Monday, July 31, 2017

Trump Goes Rogue

In Donald Trump’s White House, Reince Priebus and Sean Spicer were more than chief of staff and press secretary. They were the president’s connection to the Washington establishment: the donors, flacks and apparatchiks of both parties whose influence over politics and the economy many Trump supporters wish to upend.

By firing Mr. Priebus and Mr. Spicer and hiring John Kelly and Anthony Scaramucci, President Trump has sent a message: After six months of trying to behave like a conventional Republican president, he’s done. His opponents now include not only the Democrats, but the elites of both political parties.

Since the start of his presidential campaign, Mr. Trump has made no secret of his dislike of the capital. But his contempt for the city and the officials, lobbyists, consultants, strategists, lawyers, journalists, wonks, soldiers, bureaucrats, educators and physicians who populate it becomes more acute with each passing day.

He ignores pleas to ratchet back his Twitter feed, rails against the inability of Congress to advance his agenda, bashes the press, accuses the so-called deep state of bureaucratic setbacks, and struggles to hire staff. In Robert Mueller, the special counsel, he faces a paragon of D.C. officialdom, investigating not only his campaign but also perhaps his finances. For Trump, the Senate’s failure to repeal Obamacare was more evidence of Washington dysfunction, and a reason to declare independence from Priebus, the Republicans and political norms. The call to “drain the swamp” is now a declaration of war against all that threatens his presidency.
What we have been witnessing is a culture clash: a collision of two vastly different ways of life, personal conduct and doing business. The principles by which Mr. Trump lives are anathema to Washington. He abhors schedules. He wants to be unpredictable. He doesn’t tune out critics, but responds ferociously to every one. He values loyalty to the executive above all, and therefore sees family, who are tied together by blood, as essential to a well-managed enterprise.


Mr. Trump has no patience for consultants and experts, especially the consultants and experts in the Republican Party who were proven wrong about his election. Insecurity is a management tool: keeping people guessing where they stand, wondering what might happen next, strengthens his position.
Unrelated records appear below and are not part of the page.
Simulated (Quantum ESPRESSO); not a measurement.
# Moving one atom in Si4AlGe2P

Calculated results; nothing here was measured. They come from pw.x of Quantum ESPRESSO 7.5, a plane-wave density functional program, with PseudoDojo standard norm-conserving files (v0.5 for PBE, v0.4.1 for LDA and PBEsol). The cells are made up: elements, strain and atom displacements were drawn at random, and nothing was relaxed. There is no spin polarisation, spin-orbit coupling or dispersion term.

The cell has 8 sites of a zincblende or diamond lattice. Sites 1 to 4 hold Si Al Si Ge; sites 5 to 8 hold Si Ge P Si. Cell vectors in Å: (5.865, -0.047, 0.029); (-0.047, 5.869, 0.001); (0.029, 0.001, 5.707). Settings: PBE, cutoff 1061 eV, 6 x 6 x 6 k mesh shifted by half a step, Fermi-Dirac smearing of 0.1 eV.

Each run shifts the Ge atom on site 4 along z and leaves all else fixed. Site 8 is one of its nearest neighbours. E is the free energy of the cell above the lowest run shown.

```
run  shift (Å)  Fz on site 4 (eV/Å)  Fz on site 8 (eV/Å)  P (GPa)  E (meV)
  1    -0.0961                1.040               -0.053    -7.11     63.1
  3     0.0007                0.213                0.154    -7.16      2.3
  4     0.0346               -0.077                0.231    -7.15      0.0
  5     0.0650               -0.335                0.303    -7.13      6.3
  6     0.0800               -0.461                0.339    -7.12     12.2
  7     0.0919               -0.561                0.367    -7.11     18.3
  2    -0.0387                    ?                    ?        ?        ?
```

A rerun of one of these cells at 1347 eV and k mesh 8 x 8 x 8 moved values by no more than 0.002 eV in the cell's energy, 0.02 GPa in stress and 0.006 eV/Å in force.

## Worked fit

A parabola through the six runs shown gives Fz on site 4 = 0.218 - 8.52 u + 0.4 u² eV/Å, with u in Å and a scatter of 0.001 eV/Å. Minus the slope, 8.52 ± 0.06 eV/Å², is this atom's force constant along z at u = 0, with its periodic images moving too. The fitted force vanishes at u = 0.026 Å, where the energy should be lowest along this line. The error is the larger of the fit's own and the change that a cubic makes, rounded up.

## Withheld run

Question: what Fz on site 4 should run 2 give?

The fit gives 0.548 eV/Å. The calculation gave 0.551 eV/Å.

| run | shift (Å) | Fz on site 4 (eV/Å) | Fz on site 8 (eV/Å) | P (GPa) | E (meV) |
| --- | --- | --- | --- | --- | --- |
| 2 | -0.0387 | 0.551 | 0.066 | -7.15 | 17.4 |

Mr. Trump’s bombast, outsize personality, lack of restraint, flippancy and vulgarity could not be more out of place in Washington. His love of confrontation, his need always to define himself in relation to an enemy, then to brand and mock and belittle and undermine his opponent until nothing but Trump catchphrases remain, is the inverse of how Washingtonians believe politics should operate. The text that guides him is not a work of political thought. It’s “The Art of the Deal.”

The difference in style between Mr. Trump and Washingtonians is obvious. D.C. is a conventional, boring place. Washingtonians follow procedure. Presidents, senators, congressmen and judges are all expected to play to type, to intone the obligatory phrases and clichés, to nod their heads at the appropriate occasions, and, above all, to not disrupt the established order. We watch “Morning Joe” during breakfast, attend a round table on the liberal international order at lunch, and grab dinner after our summer kickball game. No glitz, no glam, no excitement.

Washingtonians avoid conflict. When someone is disruptive on the Metro we shuffle our feet, look another way, turn in the opposite direction. Residents of the “most literate city” in America, we do not shout, we read silently. We lament partisanship, and we pine for a lost age when Democrats and Republicans went out for drinks after a long day on Capitol Hill. The extent of our unanimity is apparent in the Politico poll of bipartisan “insiders,” the vast majority of which, regardless of party or ideology, tend to agree on who is up, who is down, who will win, who will lose.

To say that Donald Trump challenges this consensus is an understatement. Not only is he politically incorrect, but his manner, habits and language run against everything Washington professionals — in particular, people like Reince Priebus — have been taught to believe is right and good.

This is what distinguishes him from recent outsider presidents such as Bill Clinton and Ronald Reagan: Both had a long history of involvement in politics, and thought the Washington political class might play some role in reform. Mr. Trump does not.


In this respect, Mr. Trump has more in common with Jimmy Carter. Neither president had much governing experience before assuming office (Mr. Trump, of course, had none). Like Mr. Carter, Mr. Trump was carried to the White House on winds of change he did not fully understand. Members of their own parties viewed both men suspiciously, and both relied on their families. Neither president, nor their inner circles, meshed with the tastemakers of Washington. And each was reactive, hampered by events he did not control.

If President Trump wants to avoid Mr. Carter’s fate, he might start by recognizing that a war on every front is a war he is likely to lose, and that victory in war requires allies. Some even live in the swamp.